Let's raise some specific complaints:

>So if you see "2 days 18 hours" that means "66 hours total time spent on this activity".

Completely superfluous. He goes on for 3 sentences explaining that a day contains 24 hours. WOW! AND he couldn't figure out how to keep his units, or make it unitless.

Chart 2:

>Here's how my work week tends to break down:

We break down the day into 4 time frames. Why? When does each timeframe begin and end? If the time is for a "work week" then why the hell does "monday" contain almost 200 hours? That's for 6 months, you say? Why?! It should be an average for a work week! No one intuitively knows how many hours occur on mondays over a 6 month period. Is that a lot of hours, or a few? You would have to do some mental math to even interpret this chart.

Chart 3:

>stacked bar graph

Enough said. It's impossible to comparatively interpret stacked bar graphs over time. You want to use a line graph when you want to compare things over time. Tell me, did he spend more time podcasting on 7/21, or the week after that? "Obvious!" you say, "he spent more time! It's clear!" Look again, however! The next week is 7/28, but the next label is 8/18. What? Where is 7/28? The labels are seemingly randomly distributed, with no rhyme or reason! Eventually you find 7/28 and lo-and-behold... they look about the same, but had to mouse over it to check, didn't you? Because they are separated vertically by nearly the entire chart.

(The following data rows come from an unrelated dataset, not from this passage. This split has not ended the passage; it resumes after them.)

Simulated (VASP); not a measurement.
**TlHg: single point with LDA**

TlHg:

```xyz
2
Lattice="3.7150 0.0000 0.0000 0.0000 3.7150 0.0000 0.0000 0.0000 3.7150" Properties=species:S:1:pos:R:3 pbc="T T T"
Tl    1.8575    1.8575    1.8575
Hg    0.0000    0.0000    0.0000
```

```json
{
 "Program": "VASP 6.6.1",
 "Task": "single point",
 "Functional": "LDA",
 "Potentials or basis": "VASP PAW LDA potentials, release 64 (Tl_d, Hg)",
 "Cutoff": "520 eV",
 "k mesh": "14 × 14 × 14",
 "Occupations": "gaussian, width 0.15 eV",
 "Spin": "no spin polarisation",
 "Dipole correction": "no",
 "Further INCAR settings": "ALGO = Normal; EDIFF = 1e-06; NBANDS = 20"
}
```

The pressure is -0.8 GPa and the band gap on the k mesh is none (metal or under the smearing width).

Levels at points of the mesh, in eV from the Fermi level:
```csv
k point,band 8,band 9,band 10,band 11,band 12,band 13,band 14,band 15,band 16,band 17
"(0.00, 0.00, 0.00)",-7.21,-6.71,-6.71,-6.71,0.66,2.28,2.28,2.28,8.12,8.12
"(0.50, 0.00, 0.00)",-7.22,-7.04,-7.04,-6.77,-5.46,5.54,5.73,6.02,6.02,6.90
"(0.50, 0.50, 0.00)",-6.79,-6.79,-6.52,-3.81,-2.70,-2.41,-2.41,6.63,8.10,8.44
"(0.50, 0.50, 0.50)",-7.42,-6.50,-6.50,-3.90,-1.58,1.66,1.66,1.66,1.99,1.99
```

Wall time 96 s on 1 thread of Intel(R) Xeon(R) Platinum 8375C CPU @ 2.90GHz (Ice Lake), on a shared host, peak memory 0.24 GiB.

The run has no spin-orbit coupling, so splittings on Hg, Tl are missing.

And we didn't even get around to Happiness 3.0 Make a Change App Activity, which contains 41 distinct labels, and you can only read 3 of them at a time, and has all the same problems as the above... Or the Instagram chart that seems to contain the entire message as the label? Does an instagram post take 4 hours to make? What does this chart even mean?

Let's not sit here and suggest that it's "friendly advice" that a person isn't being helpful when they don't defend every statement they make. Anyone who tried to read this, actually read this, would immediately see that these charts are garbage and nearly meaningless. They probably make sense to the person who made them, but as a method of conveying information in a blog post to others, we can criticize without writing a dissertation about the mistakes here.

^ unfriendly advice




curiously, that third graph for me has order 7/7 7/14 8/18 8/25 7/21 8/4

If you didn't mistate the dates, then it might even be changing its random distribution :-)


Hah, in this case, I think the labels were so confusing I forgot what data I was even looking at. Yes you're right, it was 7/14 and 7/21.